Listening sessions started with an Auris Audio Blues turntable with the Hana SL cartridge and the repertoire that I know quite well – it was the “Far From The Maddening Crowds” album by the British electronic music composer and producer Nicholas Bracegirdle, also known as Chicane. This is one particular album that’s both well-recorded and also the one I’m pretty familiar with. What actually struck me here just right from the beginning with the GUM Evolution was that the entire presentation was better as a whole. Especially, what may be interesting here, the timbre and the quality of the entire spectrum was significantly improved. Also, in the sense that the higher registers were more agile yet much cleaner. It’s not only about the quieter background, but rather the better ability to provide information in the farther planes of sonic reproduction.
It was more composed with both the GUM Evolution and GUM compared to the Auris’ turntable standing directly on my SolidSteel rack. Yet the other thing that was also quite obvious was rather an interesting one. Because music itself had a much better agility and all those things that are usually seen (or actually heard) as the virtues of a good analogue source were more pronounced here. Take that fluidity of the spinning vinyl for example. It was more prominent with the GUM platforms, it’s like if there was less friction or any motor-related influence on the sound here. Especially on “Red Skies” the bass notes were much more propulsive and better defined. On this particular track what also added to the final effect was that it wasn’t only the base, but rather the entire spectrum was clearer and more resolving.

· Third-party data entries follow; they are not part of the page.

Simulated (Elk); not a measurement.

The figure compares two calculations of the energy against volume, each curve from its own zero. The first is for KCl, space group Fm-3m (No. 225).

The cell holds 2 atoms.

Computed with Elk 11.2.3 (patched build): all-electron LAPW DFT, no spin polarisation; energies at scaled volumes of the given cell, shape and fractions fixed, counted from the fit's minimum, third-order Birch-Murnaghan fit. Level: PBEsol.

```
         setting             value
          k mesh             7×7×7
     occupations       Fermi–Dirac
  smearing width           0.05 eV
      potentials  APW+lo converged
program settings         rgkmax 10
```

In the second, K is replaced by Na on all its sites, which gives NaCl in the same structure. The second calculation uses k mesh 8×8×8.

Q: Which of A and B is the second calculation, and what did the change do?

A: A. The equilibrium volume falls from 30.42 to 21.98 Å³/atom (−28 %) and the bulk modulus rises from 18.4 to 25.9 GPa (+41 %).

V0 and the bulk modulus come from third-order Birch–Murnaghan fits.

As a side note here came an interesting realisation. The Tewo Audio’s GUM platforms changed the sound of the Auris turntable to such an extend that I decided to do any further review of turntables with those platforms beneath them. Since this is a much wider subject actually, I will get back to this in the summary.
Changing the music a bit, but still staying with the UK-based productions, I put the Annie Lennox’s “Diva” record to let it spin. Here the changes were also noticeable. And in this one particular case it was the timbre once again, yet here it was more obvious and palpable. The sound became more organic and far more composed, especially on tracks like “Precious”. The effect was an interesting one. And its explanation here would require a bit of both context and some perspective as well. This one particular album has a tendency to sound both brittle and harsh. It’s especially obvious on a lesser digital sources and it can be to such an extend that I sometimes suspected that the beryllium midrange drivers were somehow pronouncing their end-of-their spectrum resonance (which they actually don’t have).
Yet the same album on the analogue rig sounded actually much cleaner and composed, without losing any of the dynamic and clout. With the Tewo Audio it was like it was finally sounding the way it should. I actually can’t remember when I heard the first former Eurythmics vocalist solo record sounding so right, just without anything added. And, you see, the thing is that the Tewo Audio platforms just closed the gap here between sounding “almost right” and sounding really, I mean really right. There was just something that struck me here right from the beginning, even more so than with the Bracegirdle’s also first album. And what need to be emphasized here is that is was the presentation as a whole was lifted significantly rather that just providing one or two isolated aspects of sonics in a better way. There was also a sense of ease to the way the vocals were rendered, there was also more firmness when it came to throwing a soundstage.